A spate of human rights violations and environmental abuses by mining ventures backed by the International Finance Corporation (IFC), the private sector arm of the World Bank, is raising alarm over the inadequacy of its social and environmental standards.
US corporation Newmont has agreed to pay $5 million in compensation for negligently spilling cyanide at its Ahafo gold mine in Ghana, which received a $125 million loan and social and environmental guidance from the IFC (see Update 56). The spill occurred at a processing plant in October 2009, causing water contamination and damaging fisheries on which local livelihoods depend. The company failed to prevent or properly investigate the spill, and delayed notifying downstream communities and regulatory authorities, according to a ministerial panel report.
Daniel Owusu-Koranteng, director of Wacam, a Ghanaian civil society association of communities affected by mining, says this incident is the latest of a long series of human rights and environmental abuses relating to the mine: “A petition signed by over 1,200 community people from Ahafo that raised social, economic and environmental concerns about the mine was presented to the board of directors of the IFC at the time when the loan application was being considered. However, the IFC board completely ignored the issues raised by the petitioners and now we are suffering the consequences.”
In India, a subsidiary of French company Lafarge has admitted mortgaging ecologically sensitive tribal land to secure a loan from international banks, including the IFC. Though approval had previously been given for the mortgage, in February the Supreme Court halted mining operations in the area after the Shella Action Committee, a community group, protested against the land transfer and lack of mandatory environmental clearance. In an early March letter, the IFC reiterated its commitment to funding the project. The company was ordered to produce a new environmental impact assessment, seek approval from relevant agencies and fund welfare projects for tribal peoples before resuming mining.

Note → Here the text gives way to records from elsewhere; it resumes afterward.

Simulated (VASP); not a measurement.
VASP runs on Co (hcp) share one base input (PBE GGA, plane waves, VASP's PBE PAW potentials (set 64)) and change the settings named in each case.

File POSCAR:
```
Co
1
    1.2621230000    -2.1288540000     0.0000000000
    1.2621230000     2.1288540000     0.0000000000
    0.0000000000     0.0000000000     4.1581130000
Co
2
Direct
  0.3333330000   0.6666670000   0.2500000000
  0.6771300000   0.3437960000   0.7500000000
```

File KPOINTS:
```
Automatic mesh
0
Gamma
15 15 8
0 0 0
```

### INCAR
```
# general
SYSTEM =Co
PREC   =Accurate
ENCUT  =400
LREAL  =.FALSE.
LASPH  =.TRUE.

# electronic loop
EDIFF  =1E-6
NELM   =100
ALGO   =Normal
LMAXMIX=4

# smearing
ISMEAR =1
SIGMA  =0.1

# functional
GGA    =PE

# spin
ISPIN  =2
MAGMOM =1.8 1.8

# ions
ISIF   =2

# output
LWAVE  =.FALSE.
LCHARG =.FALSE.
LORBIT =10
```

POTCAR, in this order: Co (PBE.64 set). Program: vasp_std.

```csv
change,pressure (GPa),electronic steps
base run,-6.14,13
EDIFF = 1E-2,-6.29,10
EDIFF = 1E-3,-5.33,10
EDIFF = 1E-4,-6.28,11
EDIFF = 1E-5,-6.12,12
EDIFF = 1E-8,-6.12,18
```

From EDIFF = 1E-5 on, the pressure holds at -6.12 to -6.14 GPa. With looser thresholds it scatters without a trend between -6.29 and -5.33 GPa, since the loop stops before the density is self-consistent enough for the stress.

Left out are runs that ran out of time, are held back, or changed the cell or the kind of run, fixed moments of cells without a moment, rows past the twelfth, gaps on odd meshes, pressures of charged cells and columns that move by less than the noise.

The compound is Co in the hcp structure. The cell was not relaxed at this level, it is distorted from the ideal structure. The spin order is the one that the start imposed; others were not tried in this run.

Indigenous peoples in the Peruvian Amazon have also been adversely affected by the IFC’s activities in extractive industries. In early April, Shipibo-Konibo communities filed a complaint with the IFC’s ombudsman against Irish corporation Maple Energy for polluting their ancestral land and rivers with repeated oil spills.
In Yemen, community interests look to be excluded from a mining law developed with IFC assistance that is now passing through the parliament (see Update 65). “Nobody representing potentially affected communities was invited to participate in the drafting of Yemen’s mining policy,” says Nadia Daar of US NGO Bank Information Center. Though Yemen is a candidate for the Bank-supported Extractive Industries Transparency Initiative, “there was no mention of EITI in the draft code.” Conflicts of interest
The IFC’s dual role as investor and advisor to governments on taxes, regulations and laws continues to fuel charges of conflicts of interest, despite the existence of the institution’s policy for such cases (see Update 65). Concerns have been heightened by an upward trend in disputes between multinational companies and governments over revenues generated.
In February, the IFC said it would make no further investments in the Democratic Republic of Congo (DRC) until a dispute over the Kolwezi copper and cobalt project – in which the IFC has a 7.5 per cent share – is resolved. The DRC cancelled the project because of delays and the refusal by lead investor First Quantum Minerals to revise the contract, made under the post-war transitional government, to give better terms to the state. The IFC’s advisors have played a leading part in encouraging pro-business reforms in the DRC. The case is currently before an international tribunal.
Cases relating to extractive resources have also proliferated at the International Centre for the Settlement of Investment Disputes, an arbitration forum which is part of the World Bank Group (see Update 66). According to Rebecca Dreyfus of the Washington-based Institute for Policy Studies, this “reflect[s] the growing practice among global corporations of bypassing countries’ domestic legal systems and bringing cases over sensitive resource rights issues before unaccountable international tribunals.”